Perhaps, then, it was the text that helped get the tweet 1,000 comments and more than 5.3 million views.

“The baguette on the left is obviously much better than the baguette on the right and I challenge anyone to a duel who would dare to claim otherwise,” he wrote.

While he might have been trying to provoke a reaction, the response is a gauge of just how much the French care about their baguettes, and, in particular, how long they are baked in the oven.

Some claimed the debate was the most French they had ever seen.

So, what are the options, when it comes to baking baguettes?
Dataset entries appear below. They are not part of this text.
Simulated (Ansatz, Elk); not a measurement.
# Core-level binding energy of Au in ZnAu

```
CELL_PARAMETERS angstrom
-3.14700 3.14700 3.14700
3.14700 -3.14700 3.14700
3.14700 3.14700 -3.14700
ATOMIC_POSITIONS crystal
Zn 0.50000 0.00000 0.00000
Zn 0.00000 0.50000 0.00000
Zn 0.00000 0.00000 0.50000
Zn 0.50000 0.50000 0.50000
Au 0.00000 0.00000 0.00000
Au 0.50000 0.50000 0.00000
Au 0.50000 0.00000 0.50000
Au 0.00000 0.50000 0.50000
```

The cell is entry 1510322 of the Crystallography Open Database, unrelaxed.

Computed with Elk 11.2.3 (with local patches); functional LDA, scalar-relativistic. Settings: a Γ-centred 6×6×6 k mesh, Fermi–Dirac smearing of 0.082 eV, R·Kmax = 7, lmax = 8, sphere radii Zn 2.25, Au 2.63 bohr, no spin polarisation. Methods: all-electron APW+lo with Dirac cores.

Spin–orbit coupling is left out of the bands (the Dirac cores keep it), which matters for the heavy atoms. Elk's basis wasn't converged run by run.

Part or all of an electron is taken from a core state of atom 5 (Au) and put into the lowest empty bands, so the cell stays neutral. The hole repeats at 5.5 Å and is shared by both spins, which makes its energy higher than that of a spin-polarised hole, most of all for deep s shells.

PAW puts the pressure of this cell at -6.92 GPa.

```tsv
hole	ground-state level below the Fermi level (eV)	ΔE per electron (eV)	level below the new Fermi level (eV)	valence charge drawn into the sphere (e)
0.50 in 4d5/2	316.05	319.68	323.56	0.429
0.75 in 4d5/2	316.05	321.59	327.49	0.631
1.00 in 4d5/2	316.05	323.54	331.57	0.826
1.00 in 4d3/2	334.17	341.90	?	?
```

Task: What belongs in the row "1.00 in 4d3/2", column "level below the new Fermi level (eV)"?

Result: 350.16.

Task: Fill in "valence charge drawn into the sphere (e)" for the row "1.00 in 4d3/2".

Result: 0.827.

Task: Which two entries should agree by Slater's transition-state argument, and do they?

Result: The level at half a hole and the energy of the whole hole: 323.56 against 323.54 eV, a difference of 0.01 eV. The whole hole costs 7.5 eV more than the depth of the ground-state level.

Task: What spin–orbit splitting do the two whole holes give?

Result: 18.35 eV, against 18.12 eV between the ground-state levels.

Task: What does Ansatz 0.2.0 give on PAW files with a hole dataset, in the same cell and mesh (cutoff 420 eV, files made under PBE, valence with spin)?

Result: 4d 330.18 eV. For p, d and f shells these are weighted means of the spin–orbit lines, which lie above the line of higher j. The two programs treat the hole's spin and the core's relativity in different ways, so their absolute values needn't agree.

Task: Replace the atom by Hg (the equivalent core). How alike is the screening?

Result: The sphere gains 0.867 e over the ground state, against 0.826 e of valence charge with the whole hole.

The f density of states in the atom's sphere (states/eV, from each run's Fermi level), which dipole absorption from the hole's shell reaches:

Bien cuite (well done) is the most traditional option and seemingly Sébastien’s preference.

Read more: Learn from the French: how to order the perfect baguette

People like him argue that cooking the baguette for longer “brings out its aromas” and is easier to digest than bread that has been in the oven for fewer minutes.

There is also a historical reason why bien cuite is so well-established.

Frédéric Roy, a baker from Nice, told BFMTV that between the war and the 1970s, baguettes were made over a wood fire that left a fairly thick crust.

“This allowed the bread to keep longer because at the time in small towns, the baker only passed one to two times a week.”

Dominique Anract, president of the Confédération Nationale de la Boulangerie-Pâtisserie Française, told The Connexion he had observed between Paris and the rest of the country.

He said the regions preferred well-done baguettes, while the French capital was more open to whiter sticks.

“There are really no scientific rules behind it,” said Mr Anract.

But purists, he added, had made their choice.

“If you look at the national baguette championship, bakers cook baguettes bien cuites,” he said.

Read more: Baguette, petits pains: Seven French expressions to do with bread

The next type on the scale you might hear asked for in a French bakery: mi-cuite (less-cooked) or pas trop cuite (not too cooked).

That’s the halfway house between bien cuiteand - to the horror of the traditionalists - the blanche (white) baguette.

Fanny Reigaza, manager of L’Atelier des pains & Co bakery in Suresnes, on the outskirts of west Paris, said her clients ordered about the same amount of well-done and less-cooked baguettes.

But Ms Reigaza and Mr Anract both said more and more people were opting for the softer option, sometimes because of dental implants.

"You go to any baker today, the traditional baguette is baked blond, it is rare that it is really well baked,” Damien Dedun, a baker from Paris, told BFMTV.

“The customer prefers to eat unbaked bread because we've gotten used to it that way, and we obviously adapt to what the customer wants so it's kind of a vicious circle.”

"It's a fashion, a new consumption habit that we owe to supermarkets,” added the baker.

"When mass distribution appeared in the 1980s, it offered the so-called white baguette, very Parisian and mass-produced, and people got used to it. It stayed.”